Craig Mastantuono March 23, 2016

The US Supreme Court issued a decision in Caetano v. Massachusetts vacating a Boston woman’s conviction for possessing a stun gun, after the highest Court in Massachusetts held that the Second Amendment did not extend that far. SCOTUS held that, consistent with its decisions in D.C. v. Heller and McDonald v. Chicago, the Second Amendment includes arms that did not exist at the time of founding, and is not limited to weapons useful in warfare. The concise two-page opinion is available here.

Wisconsin also has a law prohibiting the possession of any electric weapon without a concealed carry license, which is a felony offense carrying up to 6 years in prison. Wis. Stat. § 941.295(1m) and (2g). The statute defines an electric weapon as “any device which is designed, redesigned, used or intended to be used, offensively or defensively, to immobilize or incapacitate persons by the use of electric current.”

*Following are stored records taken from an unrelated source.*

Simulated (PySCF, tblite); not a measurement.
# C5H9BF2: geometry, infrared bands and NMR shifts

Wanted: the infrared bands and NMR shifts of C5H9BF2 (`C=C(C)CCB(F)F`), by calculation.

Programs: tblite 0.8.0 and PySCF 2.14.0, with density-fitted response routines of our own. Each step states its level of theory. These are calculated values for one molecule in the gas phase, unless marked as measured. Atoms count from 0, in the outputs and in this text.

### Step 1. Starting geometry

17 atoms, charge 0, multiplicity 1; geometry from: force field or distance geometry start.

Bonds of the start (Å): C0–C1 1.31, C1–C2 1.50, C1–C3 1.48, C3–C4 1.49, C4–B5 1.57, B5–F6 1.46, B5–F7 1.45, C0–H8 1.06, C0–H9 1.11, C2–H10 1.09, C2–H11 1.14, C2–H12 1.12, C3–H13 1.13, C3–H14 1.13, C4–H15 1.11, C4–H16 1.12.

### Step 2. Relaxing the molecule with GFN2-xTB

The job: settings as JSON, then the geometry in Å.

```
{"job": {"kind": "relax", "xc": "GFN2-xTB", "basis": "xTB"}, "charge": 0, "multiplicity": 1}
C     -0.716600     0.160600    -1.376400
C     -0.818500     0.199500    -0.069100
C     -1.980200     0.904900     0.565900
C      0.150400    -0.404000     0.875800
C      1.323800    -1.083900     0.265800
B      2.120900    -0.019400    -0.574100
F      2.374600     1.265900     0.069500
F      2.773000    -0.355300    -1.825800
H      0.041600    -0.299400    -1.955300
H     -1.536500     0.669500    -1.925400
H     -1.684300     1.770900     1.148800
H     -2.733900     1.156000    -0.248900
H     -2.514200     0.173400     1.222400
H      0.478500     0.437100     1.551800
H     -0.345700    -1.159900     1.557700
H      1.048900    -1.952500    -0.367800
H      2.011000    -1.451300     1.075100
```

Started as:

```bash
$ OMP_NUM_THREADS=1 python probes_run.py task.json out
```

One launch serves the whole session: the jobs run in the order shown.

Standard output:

It is worth noting that carrying a concealed handgun generally without a license is a misdemeanor offense, carrying up to 9 months in jail. Wis. Stat. § 941.23. The disparity in penalties is significant – a difference of 63 months or more than 5 years. In our experience at Mastantuono & Coffee, district attorney’s offices in Wisconsin are filing felony charges for possession an electric weapon, but have been persuaded off of it in negotiations. With the SCOTUS decision in Caetano, we anticipate that there will be additional challenges to this statute in Wisconsin. We will continue to litigate and follow this issue, and post updates.